Breaking the silence: how to combat willful blindness in the workplace
Willful blindness clearly comes at a cost. Ironically, strong organizational cultures can fuel the problem by creating an impetus for conformity among employees. The very same values that are supposed to drive performance in our organizations may actually be creating a cookie-cutter army of staff who bring to the table the same belief systems, assumptions and blind spots. Building organizations that overcome those limitations is to everyone’s benefit.
The question is, how?
#1: Hire people different from you.
Diversity in recruitment has been a hot topic in recent years, but while we’re beginning to recognize prejudice or bias in areas such as race, gender or disability, there is strong evidence that we continue to subconsciously hire people who affirm or align with our own mental models.

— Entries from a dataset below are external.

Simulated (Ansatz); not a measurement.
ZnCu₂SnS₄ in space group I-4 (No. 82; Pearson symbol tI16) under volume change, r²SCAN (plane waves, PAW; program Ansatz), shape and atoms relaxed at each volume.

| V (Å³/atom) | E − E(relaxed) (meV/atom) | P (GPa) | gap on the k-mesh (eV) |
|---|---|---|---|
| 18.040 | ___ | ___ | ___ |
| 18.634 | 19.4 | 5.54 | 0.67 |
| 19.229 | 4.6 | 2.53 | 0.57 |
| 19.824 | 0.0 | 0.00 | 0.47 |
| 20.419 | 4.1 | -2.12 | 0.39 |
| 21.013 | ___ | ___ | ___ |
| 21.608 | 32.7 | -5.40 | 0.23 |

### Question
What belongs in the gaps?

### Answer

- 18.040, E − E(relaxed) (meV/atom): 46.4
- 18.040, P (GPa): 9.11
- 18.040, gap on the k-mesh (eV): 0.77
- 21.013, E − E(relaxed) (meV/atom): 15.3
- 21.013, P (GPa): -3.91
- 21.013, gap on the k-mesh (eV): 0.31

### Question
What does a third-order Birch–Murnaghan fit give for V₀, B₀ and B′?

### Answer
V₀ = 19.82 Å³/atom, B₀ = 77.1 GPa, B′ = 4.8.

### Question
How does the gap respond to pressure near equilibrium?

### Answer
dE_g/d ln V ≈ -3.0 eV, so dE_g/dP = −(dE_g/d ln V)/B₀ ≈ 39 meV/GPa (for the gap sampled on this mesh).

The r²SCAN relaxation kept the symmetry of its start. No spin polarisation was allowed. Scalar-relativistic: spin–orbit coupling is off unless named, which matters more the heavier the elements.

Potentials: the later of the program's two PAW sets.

Surrounding ourselves with people who have different perspectives, experiences and arguments to bring to the table allows us to appreciate the limitations of our own. Addressing unconscious bias in the recruitment process needs to go further. Being aware of the problem is a positive starting point: but additional training to retain an open mind and bringing different scenarios or questions into the hiring process can help find those healthy differences needed to break out of ‘mini-me’ hiring.
#2: Break down siloes.
Traditional hierarchal organization structures that segregate staff into departments or offices are a breeding ground for willful blindness. This is also the case for vertical siloes between different layers of seniority.
Empower staff to find one another outside of rigid structures and to collaborate across traditional barriers. This promotes the sharing of different ideas and perspectives, challenges the ‘that’s the way we’ve always done things around here’ mentality, and pushes us outside our comfort zones. This could be through inter-departmental brainstorming or idea sharing, building better connections between staff with a skill or interest-focused directory, or having a shared internal space such as an intranet.
For vertical siloes, instilling bottom-up communication routes is key. Ensure your grass-roots staff can be heard and that ideas can be escalated upwards.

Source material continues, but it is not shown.